In Europe, new banks have been establishing themselves over the last few years, using a European fintech banking license to disrupt the market there and bring customer-centric banking to the region. With the introduction of digital banking licenses in Hong Kong and plans to grant similar licenses in Singapore and Taiwan, the same level of disruption is expected in Asia.
The future of cashless and branchless banks is becoming a reality, but not all modern banks are created equal and not all offer the same products and services. With so many new banks and financial services providers emerging it can be difficult to differentiate between the various categories of modern banks.
One option for categorising modern banks is by the type of banking license they have. The main licensing options for today’s banks include:
- Traditional Banking License
- Fintech/Digital/Virtual banking license
- Extended Banking License
- E-money license
Traditional Banking License
As the name suggests, banks with this type of license follow a traditional formula for offering financial products and services, they include a physical presence, with widespread branches and large-scale operations. Many traditional banks are looking for ways to reduce their branch numbers to cut costs and are focusing on digitalising their systems in order to keep up with new players in the industry.
Fintech/Digital/Virtual Banking License
Thanks to fintech, digital and virtual banking licenses, new banks have emerged that offer the same products and services as a traditional bank but without branches and with a laser-focus on online customer experience. New banks such as Monzo, Starling Bank or N26 are able to provide customers with deposit accounts, loans and payment services all through digital-only channels and without physical branches.
Extended Banking License
Providers using this license are digital-only banks that leverage a parent bank’s license to offer a broad scope of financial products and target a distinct group of customers.
Digital banks are distinct from their parent bank, with a unique brand, service offering and often with separate offices and leadership teams. Examples of this are Max by Credit Mutuel Arkea, Up by Bendigo and Adelaide Bank or the now-defunct Finn by JP Morgan Chase, which was setup to target the millennial market.
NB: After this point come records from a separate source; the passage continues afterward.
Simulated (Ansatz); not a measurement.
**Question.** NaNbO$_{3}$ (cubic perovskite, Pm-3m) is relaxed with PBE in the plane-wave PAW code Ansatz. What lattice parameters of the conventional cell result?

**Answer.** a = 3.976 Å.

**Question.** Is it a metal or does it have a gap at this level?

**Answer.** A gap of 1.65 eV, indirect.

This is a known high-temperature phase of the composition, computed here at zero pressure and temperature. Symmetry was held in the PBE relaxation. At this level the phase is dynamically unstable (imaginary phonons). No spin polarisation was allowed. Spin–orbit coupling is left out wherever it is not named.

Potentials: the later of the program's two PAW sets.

With only an e-money license or similar, E-money institutions (EMIs) or Payment Service Providers (PSPs) do not have full banking licenses and are restricted when it comes to the range of payments and banking services they can offer to customers. Generally, they offer payment services such as money transfer and currency exchange. TransferWise and InstaReM both use e-money licenses to offer payments services.
Other examples of companies that have acquired e-money licenses include Google, Facebook, Amazon and Apple. While each of these big tech firms have launched various payments products, we have yet to see any of them make the full jump into financial services. It remains to be seen exactly what these giants plan on doing with their e-money licenses.
New banking licenses have made markets more competitive, brought financial products and services to the unbanked and made financial management easier for customers. The banking industry will continue to change for the better as more countries roll out similar licensing options.